Like many of us, I have an interest in good food and good business. In recent days I have been following the George Calombaris story in the press and it’s brought up a few key principles in business that are worthwhile remembering.
But before the sharpened knives of the “blame game” come out to cut down this tall poppy, let’s acknowledge that entrepreneurship is not for the faint hearted. Calombaris, together with his business partners took risks. It is the nature of entrepreneurship to take risks, lead with passion, grow and build brands, put personal reputations on the table, hire, fire, serve clients etc.
As his tale unfolds, the course that Calombaris is currently being served poses lessons that all of us in business can learn from. The following thoughts are a taster…
As Entrée: it takes courage to put yourself out there as the brand and as a person. It means that when things are going well, you remain humble. And when it’s not going that well, fails or falters, it’s going to be tough on you personally.
Key ingredients: How I show up (especially in the tough times) determines how I will be regarded respected and remembered.

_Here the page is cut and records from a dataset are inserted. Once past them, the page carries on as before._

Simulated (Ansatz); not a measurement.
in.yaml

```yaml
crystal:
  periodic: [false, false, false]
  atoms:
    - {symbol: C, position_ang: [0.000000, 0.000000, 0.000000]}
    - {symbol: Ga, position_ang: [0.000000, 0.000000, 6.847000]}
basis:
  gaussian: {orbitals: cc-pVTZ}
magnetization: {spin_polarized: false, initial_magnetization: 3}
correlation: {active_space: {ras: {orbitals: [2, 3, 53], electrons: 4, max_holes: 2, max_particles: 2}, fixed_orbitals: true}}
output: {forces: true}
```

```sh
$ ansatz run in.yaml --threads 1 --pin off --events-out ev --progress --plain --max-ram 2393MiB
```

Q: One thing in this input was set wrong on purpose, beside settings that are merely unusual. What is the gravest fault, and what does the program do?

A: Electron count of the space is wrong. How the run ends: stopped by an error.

Matched with: the question – As a leader, how do I show up? In different situations – whether under stress or otherwise. Who am I being? Am I aware enough of my own beliefs, behaviours and attitudes, and how these ‘rub off’ on those around me?
As Main Course: with the sizzling pace of fast growth that Calombaris experienced comes the need to efficiently fill the capability needed to build sustainability. Late last year we witnessed his issues with payroll. No doubt other aspects of his enterprise probably lacked the depth of skills needed to keep his plates spinning.
When we start our businesses, they are generally small enough for us to do pretty much most things that that business needs to keep going. Chief cook and bottlewasher.
But as it grows, we need to remind ourselves that we are good at some things and not others – that there are people passionate about the things that we are not. Calombaris’s story reminds me of the need to put the right skills in the right areas of the business. Being one of the most creative chefs in the country doesn’t mean that you’re a good business manager, payroll specialist, etc.
Key ingredients: For my own business that means I need to trust others to do the stuff that they are good at, and passionate about. And frankly, it’s a reminder that I’m crap at doing many things in my own business (and that is “OK”).
Matched with: Knowing that – to avoid too many cooks in my kitchen, I need to be clear about roles and responsibilities, delegate to skilled and reliable people. Trust that – as a team we are going to cook up a feast!
To Finish: in leadership I must be courageous in every step I take. Business is not for the faint hearted and the risks I take and the decisions I make have consequences that effect more than just me. Regardless of the outcome, I must own it, fully.
Matched with: Surround myself with “A-Players.” Find the right people to grow my business with me. Be OK with the fact that the right players today may not be up for the journey. Know that at times I need to change my ingredients – and hence my menu to ensure a winning team in an ever changing environment.